Discussion Speculation: Zen 4 (EPYC 4 "Genoa", Ryzen 7000, etc.)

Vattila · Oct 6, 2019

Except for the details about the improvements in the microarchitecture, we now know pretty well what to expect with Zen 3.

The leaked presentation by AMD Senior Manager Martin Hilgeman shows that EPYC 3 "Milan" will, as promised and expected, reuse the current platform (SP3), and the system architecture and packaging looks to be the same, with the same 9-die chiplet design and the same maximum core and thread-count (no SMT-4, contrary to rumour). The biggest change revealed so far is the enlargement of the compute complex from 4 cores to 8 cores, all sharing a larger L3 cache ("32+ MB", likely to double to 64 MB, I think).

Hilgeman's slides did also show that EPYC 4 "Genoa" is in the definition phase (or was at the time of the presentation in September, at least), and will come with a new platform (SP5), with new memory support (likely DDR5).

What else do you think we will see with Zen 4? PCI-Express 5 support? Increased core-count? 4-way SMT? New packaging (interposer, 2.5D, 3D)? Integrated memory on package (HBM)?

Vote in the poll and share your thoughts!

DisEnchantment · Aug 18, 2021

Bigos said:
Most of the kernel cannot even use SSE, and that is not because of feature levels but because of the design (tasks that don't clobber XMM registers don't need to save/restore them on context switches). I don't think these feature levels will mean much in the kernel, but I would like to be proven wrong (some features are unrelated to the vector registers and might make the kernel more performant).

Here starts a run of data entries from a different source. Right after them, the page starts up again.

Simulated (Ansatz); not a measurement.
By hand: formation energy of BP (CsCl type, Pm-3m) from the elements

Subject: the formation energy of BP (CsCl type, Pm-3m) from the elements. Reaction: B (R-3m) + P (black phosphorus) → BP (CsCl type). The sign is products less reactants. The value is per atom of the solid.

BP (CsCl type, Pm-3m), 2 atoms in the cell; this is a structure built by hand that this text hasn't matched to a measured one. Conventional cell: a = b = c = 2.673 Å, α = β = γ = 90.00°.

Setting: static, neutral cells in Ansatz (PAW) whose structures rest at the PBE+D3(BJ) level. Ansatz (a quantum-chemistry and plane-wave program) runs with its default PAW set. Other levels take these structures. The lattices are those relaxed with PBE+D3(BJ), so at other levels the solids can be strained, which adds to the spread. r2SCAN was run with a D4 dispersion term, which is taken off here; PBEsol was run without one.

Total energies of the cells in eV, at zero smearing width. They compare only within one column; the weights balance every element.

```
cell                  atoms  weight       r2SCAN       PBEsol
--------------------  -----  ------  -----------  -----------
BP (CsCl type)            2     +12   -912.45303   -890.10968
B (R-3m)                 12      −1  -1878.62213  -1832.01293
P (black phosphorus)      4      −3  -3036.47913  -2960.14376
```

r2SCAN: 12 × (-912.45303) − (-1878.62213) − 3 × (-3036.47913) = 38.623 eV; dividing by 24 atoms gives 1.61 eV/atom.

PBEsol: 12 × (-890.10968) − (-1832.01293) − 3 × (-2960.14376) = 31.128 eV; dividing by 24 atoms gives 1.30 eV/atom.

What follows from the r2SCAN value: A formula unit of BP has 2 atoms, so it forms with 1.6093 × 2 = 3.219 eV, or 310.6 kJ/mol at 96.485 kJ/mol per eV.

We have our SW ISV providing us a distro with AVX enabled in netfilter and the packet latency from the load balancer to the worker nodes is night and day difference.
The more complex the ebtables/iptables rules are the better the performance gains seems to be. Packet mangling, traversing the rules is much faster
This is one case that I know first hand, I wonder how many more.

Thibsie · Aug 18, 2021

https://twitter.com/x/status/1427929018234458114

512 indeed ?

JoeRambo · Aug 18, 2021

DisEnchantment said:
We have our SW ISV providing us a distro with AVX enabled in netfilter and the packet latency from the load balancer to the worker nodes is night and day difference.
The more complex the ebtables/iptables rules are the better the performance gains seems to be. Packet mangling, traversing the rules is much faster

It might not even have anything to do with AVX or vectorization. What could happen is those flags enable use of instructions like Haswell BMI and compiler can generate efficient logic, bit testing and so on code. These can make huge difference as well.
But it could also be vectorization as well, as AVX can be very efficient in pattern and substring search operations. The real question is - can compiler generate such good code, or does distro simply contain hand optimized assembly routines for hot paths? Are You getting binaries, or source to build?

Thibsie said:
https://twitter.com/x/status/1427929018234458114

512 indeed ?

Yeah, AVX512 does not come free, take AVX2 FP PRF area, multiply by 4, then multiply by not small factor to account for signals having to deal with large physical distances and also multiply by FP PRF size growth if any for ZEN4.
I think Golden Cove Core+L2 area versus ZEN4 Core+L2 is gonna be as valid process and architecture provess comparison as we are gonna ever get.

uzzi38 · Aug 18, 2021

Thibsie said:
https://twitter.com/x/status/1427929018234458114

512 indeed ?

That sounds a bit too large to me honestly. That would be an absolutely huge chunk of the die space gained from the die shrink lost just to AVX-512 registers. Not saying it's not feasible, just that I would expect it to be smaller than that.

dr1337 · Aug 18, 2021

uzzi38 said:
That sounds a bit too large to me honestly. That would be an absolutely huge chunk of the die space gained from the die shrink lost just to AVX-512 registers. Not saying it's not feasible, just that I would expect it to be smaller than that.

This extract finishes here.